Allow semantics to be defined in Python

StoneyJackson commented 1 year ago

From @fosler

"Re-write plcc.py and the files in the Std directory so that it builds an interpreter with Python3 as the implementation language. We could then call it plccp, with the Java version called plccj."

High-level Design

We extend PLCC to allow an optional 4th section is grammar files. When 4 sections are present there purposes are as follows:

[lexical specification]
%
[syntactic specification in BNF]
%
[additional syntactic rules in Java]
%
[semantic specification in Python]

When four sections are detected, PLCC operates in a new hybrid Java-Python mode. In this mode, PLCC generates the following Java code:

A class hierarchy to represent parse nodes, which includes the recursive descent logic for parsing programs in the defined language, and receives Java snippets from the 3rd section of the grammar.
Other Java files defined in the 3rd section of the grammar.
A Scan class to interact with the scanner.
A Parse class to interact with the parser.
[new] A ParseJSONAast to serialize parse trees in Java-objects into JSON.

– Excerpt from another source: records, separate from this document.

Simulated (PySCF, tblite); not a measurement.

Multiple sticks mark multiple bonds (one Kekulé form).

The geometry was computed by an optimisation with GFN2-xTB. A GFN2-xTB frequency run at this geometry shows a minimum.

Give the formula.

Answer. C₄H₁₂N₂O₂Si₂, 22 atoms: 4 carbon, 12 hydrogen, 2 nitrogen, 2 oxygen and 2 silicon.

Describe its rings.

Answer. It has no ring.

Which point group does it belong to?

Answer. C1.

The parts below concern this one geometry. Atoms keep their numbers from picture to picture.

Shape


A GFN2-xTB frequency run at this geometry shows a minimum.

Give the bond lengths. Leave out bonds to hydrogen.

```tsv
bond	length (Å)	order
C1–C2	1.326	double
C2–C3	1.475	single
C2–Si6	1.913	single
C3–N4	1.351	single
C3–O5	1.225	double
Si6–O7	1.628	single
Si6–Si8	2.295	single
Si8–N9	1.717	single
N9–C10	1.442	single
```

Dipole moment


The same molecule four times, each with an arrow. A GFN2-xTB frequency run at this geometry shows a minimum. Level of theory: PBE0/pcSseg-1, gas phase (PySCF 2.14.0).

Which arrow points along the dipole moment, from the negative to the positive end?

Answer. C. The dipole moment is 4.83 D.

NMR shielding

PLCC also generates the following Python code:

A class hierarchy to represent the parse nodes, which also receives Python snippets from the 4th section of the grammar.
Code to de-serialize ASTs encoded in JSON into python objects.
A Rep class to evaluate programs written in the defined language.

Architecture Diagram

arch

@startuml
file "grammar.py.plcc" as spec
control plcc.py
file source
package Java {
  control Scan
  control Parse
  component "Class hierarchy for parse tree" as TreeJ {
    component parser
    component syntax_checking
  }
  file Tokens
}
package Python {
  control rep.py
  component "Class hierarchy for parse tree" as TreeP {
    component semantics
  }
}
file "tree.json" as TreeJSON

source -> Scan
Scan .> Tokens
Tokens -> Parse
Parse .> TreeJSON
TreeJSON -> rep.py
TreeP --> rep.py

spec -> plcc.py
plcc.py ..> Java
plcc.py ..> Python

Java -[hidden]> TreeJSON

TreeJ --> Parse

@enduml

Pro-Con of Architecture

Pros

Java and Python support are maintained together and remain in-synch.
scan and parse are shared between the Java and Python (because they are really Java)
- Behavior is identical in either world.
- Both worlds benefit from bug fixes and improvements to these components.
- Save work reinventing these components.

Cons

Changes to scan and parse become more challenging. Mitigations:
- Automated tests for both worlds
- Decompose plcc into more independent components with language-agnostic, well-defined interfaces; e.g., scan < source | parse | rep and plcc.py itself. These can be slowly introduced over time, as/if needed.
(others?)

Working Plan

The current idea is to evolve the existing plcc system to support Python semantics.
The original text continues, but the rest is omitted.